Bank of the West closed its first auto asset-backed-securitization since 2015 last week, a $750 million transaction backed by prime retail installment contracts, according to a presale report by Moody’s Investor Service.
Fifth Third Bancorp — which has also not securitized since 2015 — issued a $1 billion ABS that closed on Sept. 20. Fifth Third had previously engaged in the asset-backed securities market in November 2015, but for Bank of the West, the absence from the auto ABS market extends back even longer, to May 2015.
“Last year, we opted to fund our auto loan portfolio through available internal liquidity sources,” Joe Rauch, senior public relations analyst for Bank of the West, told Auto Finance News. “Currently, however, the asset-back securities market is a constructive one in which issuers can achieve good funding outcomes, reflected in high levels of investor interest, issuance volumes, and pricing.”
On the other hand, several analysts and rating agencies have noted the undesirable funding outcomes in the ABS market. S&P Global’s senior director Amy Martin, for example, was expecting some mergers and acquisitions by now, but that just hasn’t happened yet.

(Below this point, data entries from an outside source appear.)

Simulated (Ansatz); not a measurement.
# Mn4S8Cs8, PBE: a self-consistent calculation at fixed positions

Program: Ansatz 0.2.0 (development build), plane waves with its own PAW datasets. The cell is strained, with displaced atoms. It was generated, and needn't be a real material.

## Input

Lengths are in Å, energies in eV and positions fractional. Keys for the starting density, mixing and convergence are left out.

“I don’t think there is a lot of new equity flowing into this space,” Martin previously told AFN. “… We’re not seeing the same capital flow into the space that we saw in 2011 through 2013.” That lack of funding may cause some of the smaller players in the space to turn to the whole loan sales market for more liquidity, she added.
Meanwhile, the credit quality of the collateral in Bank of the West’s pool — Bank of the West Auto Trust 2017-1 — is weaker than that of the pool backing its last auto ABS in 2015. The 2017-1 pool has a weighted average Fico of 745, 29 points lower than that of the 2015-1 pool, according to the presale report.
Additionally, about 60% of the pool balance has an original term greater than 72 months, an increase over the last two ABS transactions which were backed by pools comprised of less than 40% of such loans. “Longer term loans carry risks stemming from their slower amortization schedules that lead to negative equity for the borrower and a prolonged period during which the loan is exposed to negative credit events and macroeconomic factors,” Moody’s reported.
Bank of the West’s serviced portfolio consisted of indirect auto receivables totaling $4.17 billion as of June 30, a slight decrease from its $4.22 billion receivables outstanding the same time a year prior, according to a S&P Global presale report.